Nick Clegg: the new, the next Churchill?
With just 10 days to go until Britain votes in its general election, Nick Clegg, the leader of the Liberal Democrats, is the new star in the eyes of voters. According to a poll by YouGov, Clegg is the most popular British politician since Winston Churchill. Since his impressive performance in two television debates against Gordon Brown and David Cameron, the Liberal Democrats have moved from having the status of outsiders to challenging the country's two leading parties — the Conservatives and Labour — on 6 May.

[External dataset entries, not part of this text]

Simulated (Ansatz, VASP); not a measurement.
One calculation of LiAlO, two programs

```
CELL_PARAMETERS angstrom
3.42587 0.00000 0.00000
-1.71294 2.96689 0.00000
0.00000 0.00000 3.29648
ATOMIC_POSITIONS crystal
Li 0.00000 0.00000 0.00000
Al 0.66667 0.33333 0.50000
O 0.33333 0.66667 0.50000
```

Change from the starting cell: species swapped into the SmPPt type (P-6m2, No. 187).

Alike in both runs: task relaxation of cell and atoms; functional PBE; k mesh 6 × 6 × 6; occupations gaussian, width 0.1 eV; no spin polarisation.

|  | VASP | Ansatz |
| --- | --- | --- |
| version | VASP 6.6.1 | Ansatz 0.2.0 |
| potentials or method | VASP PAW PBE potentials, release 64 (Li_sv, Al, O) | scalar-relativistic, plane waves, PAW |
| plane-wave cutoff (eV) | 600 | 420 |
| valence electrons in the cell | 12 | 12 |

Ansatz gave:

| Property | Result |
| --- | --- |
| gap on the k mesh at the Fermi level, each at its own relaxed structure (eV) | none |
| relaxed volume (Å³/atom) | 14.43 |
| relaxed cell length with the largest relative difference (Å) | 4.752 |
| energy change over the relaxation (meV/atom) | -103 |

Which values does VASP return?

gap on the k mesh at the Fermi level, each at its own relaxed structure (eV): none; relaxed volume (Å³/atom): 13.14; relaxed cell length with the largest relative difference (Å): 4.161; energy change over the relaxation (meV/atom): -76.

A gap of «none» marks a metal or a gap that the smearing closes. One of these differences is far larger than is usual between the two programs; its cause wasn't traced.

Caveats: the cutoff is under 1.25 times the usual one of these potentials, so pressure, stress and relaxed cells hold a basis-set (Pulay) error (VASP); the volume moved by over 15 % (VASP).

Nick Clegg was born in Buckinghamshire in 1967, and he brings a colourful family history to British politics. His great-great-grandfather, the nobleman Ignaty Zakrevsky, was attorney general of the Russian senate, while his great-great-aunt, Baroness Moura Budberg, was the mistress of H. G. Wells, Maxim Gorky and Robert Bruce Lockhart, a famous British spy working in Moscow. Clegg's mother, Hermance van den Wall Bake, was born in Indonesia and was sent to a concentration camp by the Japanese after they captured Batavia (Jakarta) in 1942. Clegg speaks English, Dutch, French, German and Spanish.
A strong result on 6 May by his party could result in a "hung parliament", giving the Lib Dems, as they are called, near-unprecedented power.